"Though the job picture and the pace of economic improvement is more negative than it was last quarter and we remain concerned about the failure to complete a debt-ceiling deal, we believe that this situation will improve over the coming weeks and months," Wren said on a conference call.
Congress is trying to hammer out a deal with President Obama on a plan to cut federal spending and avoid a default early next month.
Wren said clients' spending plans continue largely unaffected, but that back-and-forth pattern has caused some near-term uncertainty. An agreement looked promising Tuesday.
"Short of that, everybody has been very consistent so far in terms of what their (planned spending) is for the balance of the year," Wren said.
Omnicom, which operates the OMD and PHD media agencies, posted 8.1% organic growth in the U.S. in the April-July quarter. That was slightly below the 8.2% figure for the period last year, but nearly double the growth in the first quarter of 2011.
MediaPost reported Tuesday that Philips has placed its global media and creative accounts into review. Creative has been handled by Omnicom's DDB since 2003. Media is handled by Aegis Group's Carat.
Asked about social media affecting business, Wren said it has become commonplace as part of any advertising or other campaign. Every initiative has "some social marketing component to it and it's becoming just part of the normal process that we go through in terms of wanting to ... extend the messaging."

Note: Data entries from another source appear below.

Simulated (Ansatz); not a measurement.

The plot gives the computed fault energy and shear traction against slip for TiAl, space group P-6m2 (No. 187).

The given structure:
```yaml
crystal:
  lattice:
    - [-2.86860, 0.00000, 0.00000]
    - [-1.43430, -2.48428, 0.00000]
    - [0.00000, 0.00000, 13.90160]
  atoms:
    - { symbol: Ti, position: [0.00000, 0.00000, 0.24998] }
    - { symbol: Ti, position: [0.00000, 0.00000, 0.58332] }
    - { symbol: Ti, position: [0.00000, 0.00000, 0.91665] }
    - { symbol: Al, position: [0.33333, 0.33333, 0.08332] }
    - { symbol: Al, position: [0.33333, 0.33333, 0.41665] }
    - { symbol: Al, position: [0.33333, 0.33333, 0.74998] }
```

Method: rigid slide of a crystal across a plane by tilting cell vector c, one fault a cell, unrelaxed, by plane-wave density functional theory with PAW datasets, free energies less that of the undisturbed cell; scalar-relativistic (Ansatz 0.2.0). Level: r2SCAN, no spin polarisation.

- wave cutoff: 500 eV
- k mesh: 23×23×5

The U.S. accounts for 51% of Omnicom's revenues. The company recently made a major push to expand its presence in China, and Wren said it would continue to move aggressively in other emerging markets.
"We expect to increase our acquisitions activities in other high-growth developing markets," Wren said.
In the second quarter, overall domestic revenue was up 7.8% to $1.76 billion. Outside the U.S., revenue soared 22.7% to $1.72 billion. Global profit was up 13.1% to $275.1 million.